Viken Fiber is Norway’s largest fibre company, building and operating fibre glass networks and providing broadband services, in cooperation with Altibox, across wide areas of eastern Norway. Based in Drammen, the capital of the county of Buskerud, the most populated part of Norway, the company has been building fibre networks since 2005.
“Already in 2004 we had the idea to develop the digital infrastructure and provide households and businesses with high-capacity, broadband network access points,” says CEO Anne Berit Rørlien. “Our focus was on being a challenger in the telecommunications market. For this purpose, we started a pilot project in a limited region around Oslo and equipped 500 households with fibre connections. The pilot was highly successful, despite the high costs for the cabling. Many market participants did not believe in the project, but we demonstrated that the future lies in fibre networks and that a significant return on investment is possible within a very reasonable time.”
After the successful pilot, Viken Fiber rolled out its fibre network initiative further and went from door to door. Soon, the company was able to win 20,000 fibre clients. “In 2013, five companies from the sector merged and created today’s Viken Fiber,” explains Ms. Rørlien.
Viken Fiber is owned by four utility companies – Lyse Fiberinvest, Glitre Energi, Lier Everk Holding and Hadeland Energi – and has branch offices in Oslo, Porsgrunn, Grålum and Hønefoss. “We are still a regional player concentrating on the eastern parts of Norway,” states Ms. Rørlien.

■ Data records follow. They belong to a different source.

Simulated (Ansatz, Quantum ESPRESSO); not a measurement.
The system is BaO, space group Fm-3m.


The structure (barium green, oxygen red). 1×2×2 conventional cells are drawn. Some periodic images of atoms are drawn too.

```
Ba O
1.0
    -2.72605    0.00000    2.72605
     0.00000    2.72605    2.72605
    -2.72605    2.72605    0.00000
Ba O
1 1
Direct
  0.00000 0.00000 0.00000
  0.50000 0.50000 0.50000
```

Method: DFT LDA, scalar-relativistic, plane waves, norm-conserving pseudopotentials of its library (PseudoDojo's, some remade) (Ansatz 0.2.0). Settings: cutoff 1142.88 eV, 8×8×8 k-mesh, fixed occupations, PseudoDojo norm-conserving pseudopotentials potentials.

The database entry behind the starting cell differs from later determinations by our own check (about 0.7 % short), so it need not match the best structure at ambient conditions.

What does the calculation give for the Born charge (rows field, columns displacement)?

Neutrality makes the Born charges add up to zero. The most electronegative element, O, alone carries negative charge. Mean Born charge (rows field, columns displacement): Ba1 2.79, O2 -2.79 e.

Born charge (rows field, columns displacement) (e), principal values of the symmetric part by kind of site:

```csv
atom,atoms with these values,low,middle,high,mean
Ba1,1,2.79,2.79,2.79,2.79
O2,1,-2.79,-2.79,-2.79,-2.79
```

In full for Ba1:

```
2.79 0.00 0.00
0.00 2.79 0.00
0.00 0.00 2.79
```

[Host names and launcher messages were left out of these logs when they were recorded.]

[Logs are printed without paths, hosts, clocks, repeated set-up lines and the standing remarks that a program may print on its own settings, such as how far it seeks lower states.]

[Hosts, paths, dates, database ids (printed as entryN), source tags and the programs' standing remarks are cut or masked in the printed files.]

Viken Fiber currently delivers broadband services for the Internet, television and telephone to more than 180,000 customers in over 70 municipalities. The company employs 110 people and has annual revenues of 1.5 billion NOK, or approximately 146 million EUR. Viken Fiber specializes in Fibre-to-the-Home (FTTH) connections and manages the laying of the fibre-optic cables in every region the company is developing.
We are contributing to the modernization of Norway. Anne Berit RørlienCEO
“The laying is very cost-intensive,” explains Ms. Rørlien. “Therefore, the rate of new subscribers has to be at least 50% in a defined area to make the investment pay off. Today, the connection rate is usually much higher, though, between 62 and 74%.”
To this date, Viken Fiber has laid over 5,000 km of fibre-optic cables, which is about twice the length of Norway from top to bottom. Viken Fiber plans every new cable laying project and for the actual digging and laying the company works together with experienced, reliable subcontractors.
As the fibre glass pioneer and market challenger, Viken Fiber is competing with the traditional broadband providers in Norway.
“As the building of a fibre network is very costly, the established providers had no interest in entering this market segment,” states Ms. Rørlien. “This way, we have developed into the fibre leader in Norway. There are other companies like us in the country. But the second-largest has only about 80,000 subscribers. So we are the undisputed number 1. We strongly believe in fibre as the future of broadband network infrastructure and have found a way to make it a profitable technology in spite of high investment costs. This applies to urban areas with its many concrete areas, which make cable laying expensive, and for rural areas with their often very long distances. But we are convinced of our concept and willingly accept the challenge. And we have very efficient processes and in-depth expertise. Our success and reliable work speak in favour of us.”
Another strong point of Viken Fiber is its tried-and-tested partnership with the content provider Altibox. “For the tenth time in a row, we have been jointly elected Norway’s best network provider,” says Ms. Rørlien. Viken Fiber won first place in the coveted Customer Satisfaction Award rating organized by EPSI Norway, a European leader in stakeholder management and benchmarking.
Besides supporting data-intensive broadband applications, including the Internet of Things, Viken Fiber is enabling future-oriented concepts like smart cities, integrating high-speed mobile broadband technologies. “We also plan to engage more in data centers and connect them to our high-speed fibre networks,” explains Ms. Rørlien. “In addition, we want to participate in the building of the modern 5G mobile telecommunications network, which is also based on fibre infrastructure, and expand geographically and acquire additional subscribers beyond eastern Norway. There is a lot of potential. The market is far from being saturated, and with our technology, we are making a contribution to the modernization of Norway.”